17 reviews4 followers
May 25, 2016
In this text, Sally Scholz clearly delineates a theory of what she calls *political* solidarity in opposition to social or civic solidarity. Understanding political solidarity as a mediating relation between an individual and the community--it serves as a group that is dedicated to combating oppression or injustice in some particular form. She claims such a group formation is distinct from a politics of identity, as such, members of privileged groups are able to (and perhaps ought to) join the solidary group.

Her depiction of political solidarity seems, to me, too revisionist and far too alienated from political institutional mechanisms to be of terribly much use. This is evident in the fact that many of her examples of solidarity revolve around either "protest" or so-called ethical consumerism. In this sense, while she claims solidary groups can be local, she doesn't focus on the function of local solidary groups except to claim that they need not function by virtue of democratic mechanisms.

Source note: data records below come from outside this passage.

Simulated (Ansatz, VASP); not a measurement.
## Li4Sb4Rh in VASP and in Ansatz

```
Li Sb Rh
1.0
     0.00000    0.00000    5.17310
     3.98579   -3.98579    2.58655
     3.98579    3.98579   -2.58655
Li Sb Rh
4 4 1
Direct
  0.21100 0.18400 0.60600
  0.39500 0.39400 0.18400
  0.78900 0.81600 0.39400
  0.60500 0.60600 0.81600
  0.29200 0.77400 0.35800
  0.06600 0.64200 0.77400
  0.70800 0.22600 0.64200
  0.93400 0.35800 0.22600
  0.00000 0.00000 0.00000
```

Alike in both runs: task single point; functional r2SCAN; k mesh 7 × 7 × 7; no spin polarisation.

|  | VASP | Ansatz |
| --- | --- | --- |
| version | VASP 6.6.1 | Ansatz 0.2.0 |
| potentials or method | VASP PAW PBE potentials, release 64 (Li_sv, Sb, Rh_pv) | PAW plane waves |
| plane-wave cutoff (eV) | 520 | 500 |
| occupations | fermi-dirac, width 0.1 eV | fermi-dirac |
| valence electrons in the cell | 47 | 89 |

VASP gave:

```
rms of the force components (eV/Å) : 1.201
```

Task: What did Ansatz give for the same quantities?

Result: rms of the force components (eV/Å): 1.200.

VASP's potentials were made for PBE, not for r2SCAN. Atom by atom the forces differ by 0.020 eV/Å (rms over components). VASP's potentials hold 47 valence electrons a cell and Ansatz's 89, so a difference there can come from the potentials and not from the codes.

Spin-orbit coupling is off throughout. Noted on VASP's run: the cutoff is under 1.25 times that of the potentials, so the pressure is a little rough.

Nevertheless, Scholz's perspective is a throughly liberal one: she decries the use of revolutionary violence as the antithesis of the moral relations and duties demanded by solidarity, claims that the solidary group must always be in opposition to a concrete problem that it aims to ameliorate, and functions by virtue of a simple aggregation of the acts of individuals *as* acts of the group. These elements make the theory worse off, in my opinion--as we cannot understand whether and in what conditions the use of violence by a solidary group may be permissible, we cannot theorize a solidary group with diffuse aims but a common political strategy, or understand how it is that the group relation transforms liberal individual subjectivity. Though, I will credit her with denying the humanist claim that we are (or ought to be) in global political solidarity simply by virtue of our shared difference or some essential quality of "being human."

I was most interested in her discussion of global political solidarity, which I ultimately found lacking--as it seems to boil down to either participating in a (far off) cause in whatever way one sees fit toward the aim of ending oppression of a distant other, or various pressures utilized by the states-system with all of its unequal distributions of power.